Section 234 of the Companies Act broadly states that the provisions of Chapter XV (Compromises, Arrangements and Amalgamations) shall apply mutatis mutandis to cross border inbound or outbound mergers. The MCA, vide its Notification dated April 13, 2017, has also amended the Companies (Compromises, Arrangements and Amalgamations) Rules, 2016 (Merger Rules) to insert Rule 25-A (Rule 25-A) dealing with cross-border mergers. Rule 25-A lays down the scope of the application of Section 234.
The conditions for cross border mergers under Section 234 of the Companies Act are as follows: (i) requirement of prior approval from the Reserve Bank of India (RBI); (ii) valuation of the surviving entity to be submitted to the RBI, which report must be prepared per internationally accepted principles on accounting and valuation prepared by a valuer who is a member of a recognized professional body in its jurisdiction; (iii) provisions of Sections 230-232 to be followed for cross border mergers (thus requiring approval of the NCLT, approvals from shareholders, approvals from creditors (if any), approvals from Securities and Exchange Board of India (SEBI) (for listed companies), sectoral regulators and the income tax authorities); (iv) the scheme of merger may provide for payment of consideration to the shareholders of the merging company in the form of cash or depository receipts or partly in cash and partly in depository receipts; and (v) the foreign company should be incorporated in a permitted jurisdiction, which restriction only applies in case of outbound mergers (i.e. where the surviving transferee company is a foreign company).

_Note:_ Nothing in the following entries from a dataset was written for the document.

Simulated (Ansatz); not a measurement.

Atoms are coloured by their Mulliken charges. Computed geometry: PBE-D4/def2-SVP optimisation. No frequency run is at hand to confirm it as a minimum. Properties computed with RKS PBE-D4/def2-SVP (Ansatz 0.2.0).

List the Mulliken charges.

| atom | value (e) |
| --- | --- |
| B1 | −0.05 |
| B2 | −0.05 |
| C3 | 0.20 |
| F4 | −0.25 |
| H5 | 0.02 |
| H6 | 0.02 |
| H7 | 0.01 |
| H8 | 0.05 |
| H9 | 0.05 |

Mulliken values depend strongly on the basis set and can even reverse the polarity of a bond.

Clarity has been provided to the term ‘permitted jurisdictions’ listed under Annexure B to the Companies (Compromises, Arrangements and Amalgamations) Amendment Rules, 2017, (Annexure B) which shall mean a jurisdiction where the surviving entity is located being one (i) whose securities market regulator is a signatory to the International Organization of Securities Commission's Multilateral Memorandum of Understanding (Appendix A signatories) or a signatory to a bilateral Memorandum of Understanding with SEBI or (ii) whose Central Bank is a member of the Bank of International Settlements (BIS); AND (iii) a jurisdiction that has not been identified in the public statement of Financial Action Task Force (FATF) as: a jurisdiction having strategic ‘Anti-Money Laundering or Combating the Financing of Terrorism’ deficiencies to which counter measures apply; or a jurisdiction that has not made sufficient progress in addressing the deficiencies or has not committed to an action plan developed with the FATF to address the deficiencies.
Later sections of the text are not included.